In 1681 Edmund Prideaux was elected one of the Members of Parliament for Taunton. We learn from a note in his own handwriting that on the 16th of July 1683 his home was searched for arms. Two muskets, one brass blunderbuss and four cases of pistols were removed.
 
The year of 1685 was memorable, particularly in the West Country after Monmouth landed at Lyme Regis. Edmund Prideaux, it is said, remained at Forde Abbey. News reached London that during this time Prideaux received a visit at night from a group of eight men led by Thomas Dare of Taunton; they were given horses and arms. Furthermore it was reported that one of the party, Malachi Mallock, drank the health of Monmouth.

Mallock was later arrested and appeared before Judge Jeffreys at Dorchester on September 10th and was condemned to death and should have been hanged at Bridport on September 12th. Mallock bargained for his life by offering to give evidence that would implicate Edmund Prideaux in the Rebellion.

We know from a private pocket-book kept  by Edmund Prideaux that on the 19th of June 1685 he was taken prisoner by a messenger, Mr Sayell; the entertainment of Monmouth in 1680 had caught up with him. He was released by Habeas Corpus on the 12th of July, only to be arrested again on September 14th following Mallock’s evidence against him, and transferred to the Tower.

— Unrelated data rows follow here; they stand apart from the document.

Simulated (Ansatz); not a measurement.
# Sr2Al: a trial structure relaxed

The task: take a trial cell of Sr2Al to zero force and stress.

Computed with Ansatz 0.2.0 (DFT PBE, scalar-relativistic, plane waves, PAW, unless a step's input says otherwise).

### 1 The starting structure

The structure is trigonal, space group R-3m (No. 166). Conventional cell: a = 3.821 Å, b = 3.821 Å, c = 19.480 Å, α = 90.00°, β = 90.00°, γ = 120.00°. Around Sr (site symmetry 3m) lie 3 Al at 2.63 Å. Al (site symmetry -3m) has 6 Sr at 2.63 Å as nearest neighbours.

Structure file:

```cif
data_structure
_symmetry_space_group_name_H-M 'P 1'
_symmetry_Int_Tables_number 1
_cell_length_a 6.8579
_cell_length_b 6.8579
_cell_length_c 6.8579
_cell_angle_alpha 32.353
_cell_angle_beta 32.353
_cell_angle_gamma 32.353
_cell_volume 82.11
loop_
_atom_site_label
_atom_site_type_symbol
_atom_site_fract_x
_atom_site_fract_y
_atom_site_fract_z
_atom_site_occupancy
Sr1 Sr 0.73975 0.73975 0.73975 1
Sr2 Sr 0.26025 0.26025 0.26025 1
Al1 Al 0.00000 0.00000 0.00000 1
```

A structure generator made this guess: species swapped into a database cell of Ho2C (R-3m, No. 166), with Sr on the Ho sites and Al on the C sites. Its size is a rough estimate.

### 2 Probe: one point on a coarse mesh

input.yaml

Judge Jeffreys was of the opinion that some Royalists had been ruined by the Rebellion and should be compensated from sums raised by the sale of prisoners, something Jeffrey’s did not engage in himself, with one exception: Edmund Prideaux.

Prideaux was in custody and instead of being brought to trial he was given to Jeffreys to agree his own terms with the prisoner, who had not been charged with any offence. Jeffreys insisted on a huge bribe to obtain a pardon, which was granted on the 20th of March 1686. Jeffreys used the £15,000 he got from Prideaux as part of the price he paid for his Leicester estates.

After the accession of William III, Edmund Prideaux presented a petition to Parliament for leave to bring a Bill to charge the estates of Lord Chancellor Jefferys with the restitution of the £15,000 he paid for his pardon. Following fierce opposition from Lord Chief Justice Pollexfen, trustee for the children and creditors of Jeffreys, the Bill was not carried.

His fortune greatly diminished, Edmund Prideaux lived out his days peacefully at Forde Abbey. His only son, Fraunceis Prideaux, died at Oxford aged 19. He had three daughters: Amy, who died at a young age; Elizabeth, who was married to John Speke of Somerset, and Margaret, who was married in 1690 to her cousin, Francis Gwyn of Glamorgan in Wales.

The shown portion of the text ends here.